Billboard called it "an almost-straightforward rocker" that is similar to "Whip It".

The music video for "That's Good" eschewed Devo's previous narrative style for a basic performance against a bluescreen background displaying related visuals to the song. This was intended to replicate the band's intentions for the forthcoming tour for those who would be unable to attend. The video for "That's Good" was one of the first videos that ran into censorship troubles on MTV. The juxtaposition of the image in a cartoon of a french fry penetrating the hole of a doughnut and then quickly cut to a writhing, smiling nude woman, shot from the neck up, was considered too risqué for airplay. In an interview with band member and video director Gerald Casale for the book Devo's Freedom of Choice,

"We got this call from [MTV co-founder] Les Garland, He was like, 'Look, we know what you're trying to do here.' I go, What do you mean? He goes, 'Ya know, when that cartoon French fry glides through that cartoon donut and then it's with the girl looking happy. You can have the French fry, or you can have the donut, but you can't have the French fry and the donut, Otherwise, you can't cut to the girl.' And I go, 'But what about when the French fry hits the donut and breaks in half and she's sad?' And he goes 'Alright you little smart ass.' It was horrible. Then I go, 'What about that Billy Idol video you have and the girls are in skin-tight pants and their asses are full on in the screen and his head is between her legs and then somebody slaps her ass? What about that?' He goes, 'we're talking about you, we're not talking about them."

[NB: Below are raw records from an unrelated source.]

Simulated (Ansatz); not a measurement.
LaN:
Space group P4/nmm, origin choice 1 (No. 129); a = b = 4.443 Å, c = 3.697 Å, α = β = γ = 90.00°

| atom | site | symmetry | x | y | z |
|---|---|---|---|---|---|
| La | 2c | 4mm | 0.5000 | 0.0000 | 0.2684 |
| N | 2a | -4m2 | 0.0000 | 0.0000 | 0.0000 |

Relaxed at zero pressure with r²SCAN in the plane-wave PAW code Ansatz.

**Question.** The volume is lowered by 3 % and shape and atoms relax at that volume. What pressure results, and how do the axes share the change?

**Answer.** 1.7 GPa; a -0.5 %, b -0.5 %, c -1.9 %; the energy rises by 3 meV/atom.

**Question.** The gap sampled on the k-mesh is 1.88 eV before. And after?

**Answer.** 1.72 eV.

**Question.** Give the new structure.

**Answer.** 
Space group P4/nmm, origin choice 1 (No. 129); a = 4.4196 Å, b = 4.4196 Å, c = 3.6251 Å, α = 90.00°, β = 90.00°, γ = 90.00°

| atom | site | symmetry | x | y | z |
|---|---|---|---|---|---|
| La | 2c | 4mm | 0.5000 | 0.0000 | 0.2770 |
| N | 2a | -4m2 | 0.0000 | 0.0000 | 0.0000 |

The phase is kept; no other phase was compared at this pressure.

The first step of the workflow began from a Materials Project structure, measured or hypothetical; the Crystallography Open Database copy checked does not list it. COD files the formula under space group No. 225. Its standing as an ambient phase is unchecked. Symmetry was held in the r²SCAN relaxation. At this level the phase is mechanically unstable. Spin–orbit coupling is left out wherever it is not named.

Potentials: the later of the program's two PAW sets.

Casale eventually relented and made significant cuts to the video, which he regrets because by then, "the song was going down in the charts, not up."

The word Mongoloid was originally used as a derogatory term for people of Mongolian descent in East Asia, but it was later used as an equally derogatory term for a person with Down syndrome, which is how it's used in this song.

The song reclaims the word, with the main character a proud mongoloid who is happier than most and has a job. No one even knows he has a condition.

Mark Mothersbaugh of Devo explained in an interview with Smashing Magazine: "In the bigger sense of things it was questioning man's calling himself superior to all other forms. It was just calling into question the insanity of what our value system was."

He said that while some radio stations found it objectionable and refused to play the song, the band heard from parents of kids with Down syndrome who said their kids loved the song.

"They were happy to have a song about them," Mothersbaugh said. "It wasn't making fun of mongoloids. It was kind of questioning why the value system of humans is about going out and getting a job, just mindless toil."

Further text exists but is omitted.